Soldatov noted that this war in Ukraine is different from the other Russian wars in the past few decades.
The Scale of the War
Putin has never engaged in a war of this scale before.
The Command Structure
The wars in Chechnya, Georgia, Crimea and Syria had a clear chain of command. There was always a commander in charge of the war and you knew who was in charge of the situation on the battlefield. In Ukraine, we do not know that. It is only recently that we have had a commander appointed who was in charge of the entire war.
The Relationship Between Putin and the Command
In other wars, Putin has never attacked members of his own command structure to this extent. There have been problems with the FSB, two generals have been placed under house arrest. The head of the National Guard was asked to resign and there are rumors that he is under criminal investigation. The Defense Minister disappeared and then reappeared (See Washington Post, 3/26/22). There are people in every security service that Putin is unhappy with.
The command structure was evidently not informed of the invasion until very shortly before the order was given. They did not have time to adequately prepare. (Note: This may be an indication of how little Putin trusts his command structure).
Security Services and Their Role in the War in Ukraine
While all the security services were involved in the invasion of Ukraine, they had different objectives. The FSB had two objectives. They were to collect intelligence on political activity in Ukraine and cultivate political groups which might be supportive of the invasion. They were identifying spies and political operatives.
The FSB intelligence had a big impact on Putin’s thinking about the invasion and the war. But, in the end, Putin thinks he’s the best FSB agent that has ever been.
The military and security services think tactically, but they rarely seen the bigger picture. They think about the tactics of invading Ukraine, but not the effect of the sanctions on the economy. Had they limited their actions to the Donbas, securing their position there, they might have been able to expand their control over larger parts of Ukraine without provoking the sanctions. It was their attack on Kyiv and the entire country that provoked the array of sanctions.
Ukraine is Different
Putin has strong opinions about Ukraine. He has been writing articles about Ukraine for years. And, he is emotional about Ukraine and its place within the Russian sphere. This is not just a failure of the intelligence services, it’s also partly an outcome of Putin’s emotional reaction to Ukraine and the Ukrainian people. Putin takes a dim view of the Ukrainians in relation to Russians. He had evidently decided that the Ukrainians were weak and given a shove by the Russians, the Ukrainian government would fall and be replaced by a Russian puppet.

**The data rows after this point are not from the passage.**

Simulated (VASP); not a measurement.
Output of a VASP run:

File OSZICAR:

It is unlikely that Putin would have listened to more realistic assessments of the likelihood of the success of the invasion had he been given them. He considers himself the best FSB intelligence analyst in the world.
And, the evidence seems to indicate that Putin is not receiving accurate assessments of what is going on in Ukraine. He does not read social media, or watch TV. And, he would not believe anything on Western TV. The fact that the war was going so badly for so long without any change in strategy is a further indication that Putin was not getting accurate information.